Reflection on Student Press Freedom Day: Connor Bahr

As part of #StudentPressFreedom day on Feb. 23, Mark Witherspoon, retired editorial advisor for the Iowa State Daily, and Kylee Haueter, Daily editor-in-chief, spoke about their experiences fighting for student press freedom. Students in JLMC497D First Amendment seminar attended the discussion and wrote blogs reflecting on what they heard. One of those blogs is published below.

Connor Bahr is a student at Iowa State University studying anthropology, French, and journalism and mass communication.

To begin, Mr. Witherspoon said what is arguably the most important part of his presentation and the largest takeaway I had after listening to it: “Journalism is the greatest public service.” It’s a simple message, sure, but it is also so important for student journalists to hear. Journalism is a profession that has been romanticized and demonized through history, and having someone with a resumé like Mr. Witherspoon tell you that what you are doing is important is a great feeling.

He then jumped into a couple of stories from his time at TCU and SMU in Texas, each of which imparted a unique lesson about journalism. The first was a time when TCU refused to give him a tax form that would show the income of the university and the income of top employees. Eventually, they used the law to convince the university to give it to them, but they weren’t allowed to leave the room with it. So, naturally, they brought a large copier into the room and copied the tax form without ever leaving. This story, while humorous, showed the importance of knowing the law around journalism and also the kind of tenacity you may need to get the information that is required to write a story. He finished by saying “The attitude you need is: I’m gonna get the information I need, no matter what.”

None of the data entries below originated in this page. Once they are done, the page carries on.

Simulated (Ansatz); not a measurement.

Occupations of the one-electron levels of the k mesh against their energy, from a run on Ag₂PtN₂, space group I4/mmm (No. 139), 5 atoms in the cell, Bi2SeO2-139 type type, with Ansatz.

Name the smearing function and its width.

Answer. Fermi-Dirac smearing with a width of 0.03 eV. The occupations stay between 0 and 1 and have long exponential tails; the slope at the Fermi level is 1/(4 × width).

Another story that came out of his time at TCU was about a young woman who had been sexually assaulted and who wanted Mr. Witherspoon not to run the story about it. He talked about how hard it was to listen to her recount the tale and how he essentially had to tell her that he was going to run the story because it was important for the community to know that those kinds of things were happening. This is, in my opinion, the core principle of journalism. Stories that need to be run must be run for the betterment of the people whom you serve. A journalist’s goal should be to directly change their reader’s life for the better by providing the knowledge they need to do so, and this story beautifully reflected how hard that can sometimes be.

Both of these stories show excellent examples of journalists using the First Amendment to the fullest. Freedom of the press was designed in order to allow journalists the freedom to hold people accountable, whether that be entire institutions like universities or individuals. The presentation effectively shared how important the First Amendment is but also how rewarding journalism as a profession is. Mr. Witherspoon was not only able to directly improve the lives of his readers and his community, but was also able to directly see tangible, positive changes in real-time.

This circles around nicely to that first quote. In essence, the stories highlighted the importance of journalism as a profession and the laws which make sure journalists can do that job. I hope Mr. Witherspoon a pleasant retirement and thank him for sharing his experiences with us.